Sometimes things move faster than expected. As someone with an embedded background this caught me by surprise:
Tera-Byte microSD cards are readily available and getting cheaper. Heck, you can carry ten of them in a credit card pouch. Likely to move to the same price range as hard disks ($20/TB).
That means that a 2+ square inch PCB can hold a 64-bit processor and enough storage for memory mapped files larger than 4GB.
Is the 32-bit embedded processor cost vulnerable to 64-bit 7nm devices as the FABs mature? Will video data move to the IOT edge? Will AI move to the edge? Will every embedded CPU have a built-in radio?
8-bit microcontrollers are still far more common than 32-bit devices in the embedded world (and 4-bit devices are not gone yet). At the other end, 64-bit devices have been used for a decade or two in some kinds of embedded systems.
We'll see 64-bit take a greater proportion of the embedded systems that demand high throughput or processing power (network devices, hard cores in expensive FPGAs, etc.) where the extra cost in dollars, power, complexity, board design are not a problem. They will probably become more common in embedded Linux systems as the core itself is not usually the biggest part of the cost. And such systems are definitely on the increase.

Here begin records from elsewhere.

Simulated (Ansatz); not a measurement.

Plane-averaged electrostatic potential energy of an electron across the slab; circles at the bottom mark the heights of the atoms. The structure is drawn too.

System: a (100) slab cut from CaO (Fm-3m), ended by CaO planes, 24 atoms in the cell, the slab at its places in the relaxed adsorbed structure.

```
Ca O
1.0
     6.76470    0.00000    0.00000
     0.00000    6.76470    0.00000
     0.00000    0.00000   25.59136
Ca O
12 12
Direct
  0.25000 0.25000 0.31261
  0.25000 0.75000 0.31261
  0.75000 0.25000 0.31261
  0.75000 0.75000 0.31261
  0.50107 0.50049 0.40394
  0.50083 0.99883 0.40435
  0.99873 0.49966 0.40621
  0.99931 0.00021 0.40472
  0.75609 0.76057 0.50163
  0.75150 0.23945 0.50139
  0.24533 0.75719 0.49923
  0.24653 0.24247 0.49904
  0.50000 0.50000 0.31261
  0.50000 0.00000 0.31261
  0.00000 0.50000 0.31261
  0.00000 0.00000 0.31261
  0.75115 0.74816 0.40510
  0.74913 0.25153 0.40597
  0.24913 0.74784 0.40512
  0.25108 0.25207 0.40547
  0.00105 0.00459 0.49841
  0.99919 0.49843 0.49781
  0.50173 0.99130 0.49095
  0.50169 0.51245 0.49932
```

But for microcontrollers - which dominate embedded systems - there has been a lot to gain by going from 8-bit and 16-bit to 32-bit for little cost. There is almost nothing to gain from a move to 64-bit, but the cost would be a good deal higher. So it is not going to happen - at least not more than a very small and very gradual change.
The OP sounds more like a salesman than someone who actually works with embedded development in reality.
There has always been different ways to measure the width of a cpu, and different people have different preferences.
Yes, that is common.
As is that. Sometimes the width supported by general instructions differs from the ALU width, however, resulting in classifications like
8/16-bit for the Z80 and 16/32-bit for the 68000.
Yes, also common.
No, that is not a common way to measure cpu "width", for many reasons. A chip is likely to have many buses outside the cpu core itself (and the cache(s) may or may not be considered part of the core). It's common to have 64-bit wide buses on 32-bit processors, it's also common to have
16-bit external databuses on a microcontroller. And the cache might be
128 bits wide.
That has always been the case.
Agreed.
32-bit processors have often had 64-bit registers for floating point, and 64-bit operations of various sorts. It is not new.
I agree with your points and those of Theo, but the cache is basically as wide as the registers? Logically, that is; a cacheline is several times that, probably you refer to that. Not that it makes much of a difference to the fact that 64 bit data buses/registers in an MCU (apart from FPU registers, 32 bit FPUs are useless to me) are unlikely to attract much interest, nothing of significance to be gained as you said. To me 64 bit CPUs are of interest of course and thankfully there are some available, but this goes somewhat past what we call "embedded". Not long ago in a chat with a guy who knew some of ARM 64 bit I gathered there is some real mess with their out of order execution, one needs to do... hmmmm.. "sync", whatever they call it, all the time and there is a huge performance cost because of that. Anybody heard anything about it? (I only know what I was told).
A processor can have very different "size" subcomponents. E.g., a Z80 is an 8b processor -- registers are nominally 8b. However, it support 16b operations -- on register PAIRs (an implicit acknowledgement that the REGISTER is smaller than the register pair). This is common on many smaller processors. The address space is 16b -- with a separate 16b address space for I/Os. The Z180 extends the PHYSICAL address space to 20b but the logical address space remains unchanged at 16b (if you want to specify a physical address, you must use 20+ bits to represent it -- and invoke a separate mechanism to access it!). The ALU is *4* bits.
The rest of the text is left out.